There are a lot of people explaining GitFlow in different blog posts and videos. I could not find one that, using the correct arguments, explained what it is good for. These are my personal opinions and you don't have to agree =)

GitFlow is really the simplest thing. Let's divide the people working with a project into 2 different roles, developers and configuration manager(s), and look at what they do.

GitFlow as a developer

As a developer you have 2 kinds of branches.

  • develop Integration branch. Refers to the next release.
  • feature/X Feature branch where feature X is developed.

You may have feature branches that branch out of other feature branches. In order to, easily, collaborate with other developers on a larger feature. You may call that large feature branch, integration branch.

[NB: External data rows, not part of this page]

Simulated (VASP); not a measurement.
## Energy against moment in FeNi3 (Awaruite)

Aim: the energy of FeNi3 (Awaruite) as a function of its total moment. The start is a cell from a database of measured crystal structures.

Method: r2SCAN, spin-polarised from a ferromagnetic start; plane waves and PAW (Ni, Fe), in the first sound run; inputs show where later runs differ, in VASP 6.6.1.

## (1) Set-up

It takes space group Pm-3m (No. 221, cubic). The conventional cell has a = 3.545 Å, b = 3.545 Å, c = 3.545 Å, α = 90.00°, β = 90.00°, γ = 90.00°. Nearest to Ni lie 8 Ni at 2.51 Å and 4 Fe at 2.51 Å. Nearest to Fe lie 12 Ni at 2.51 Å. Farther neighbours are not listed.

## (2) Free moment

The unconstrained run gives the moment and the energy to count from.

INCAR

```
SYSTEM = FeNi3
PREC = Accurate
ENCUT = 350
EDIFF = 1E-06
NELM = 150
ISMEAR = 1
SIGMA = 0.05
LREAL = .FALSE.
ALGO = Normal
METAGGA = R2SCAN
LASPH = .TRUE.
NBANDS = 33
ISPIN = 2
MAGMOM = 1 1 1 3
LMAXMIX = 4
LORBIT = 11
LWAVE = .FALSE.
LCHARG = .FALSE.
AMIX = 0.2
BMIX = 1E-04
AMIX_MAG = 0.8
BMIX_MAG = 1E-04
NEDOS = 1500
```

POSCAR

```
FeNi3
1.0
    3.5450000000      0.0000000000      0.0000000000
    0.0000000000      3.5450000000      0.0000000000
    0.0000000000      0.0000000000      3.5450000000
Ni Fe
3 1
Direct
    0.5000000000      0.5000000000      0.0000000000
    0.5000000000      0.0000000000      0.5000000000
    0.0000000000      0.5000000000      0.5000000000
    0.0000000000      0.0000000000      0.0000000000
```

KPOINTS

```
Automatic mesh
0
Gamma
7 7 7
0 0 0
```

  • You should always merge code to develop as fast as you can. To spread commits quick and avoid merge conflicts.
  • You should regularly rebase, or merge, develop into you feature branch. To base you code on the latest features and refactorings and avoid merge conflicts.

To work on the next release. You branch out of develop, work with the feature, merge back to develop.

*    (develop)  Merge branch 'feature/work-with-correcting-a' into develop 
|\  
| *  (feature/work-with-correcting-a) Correcting a
|/  
*     Merge branch 'feature/work-with-a' into develop 
|\  
| *  (feature/work-with-a)  a 
|/  
* 

To work on the next-next release, or even further into the future, simply don't merge it back to develop before next-next is next. And keep in mind, it may be a good idea to merge it into develop earlier, to avoid merge conflicts, if you can do feature toggling.

As a developer, this is all there is to it! This is how developers most often prefer to work. Just look at any open source repository. Most often you fork the main repository and the master in your fork is your feature branch. But still, this is as simple as it can get and this is how developers do it!

GitFlow as a configuration manager

As a configuration manager you have 2 kinds of branches.

  • master This is the what's in production.
  • release-X This is what's included in release X.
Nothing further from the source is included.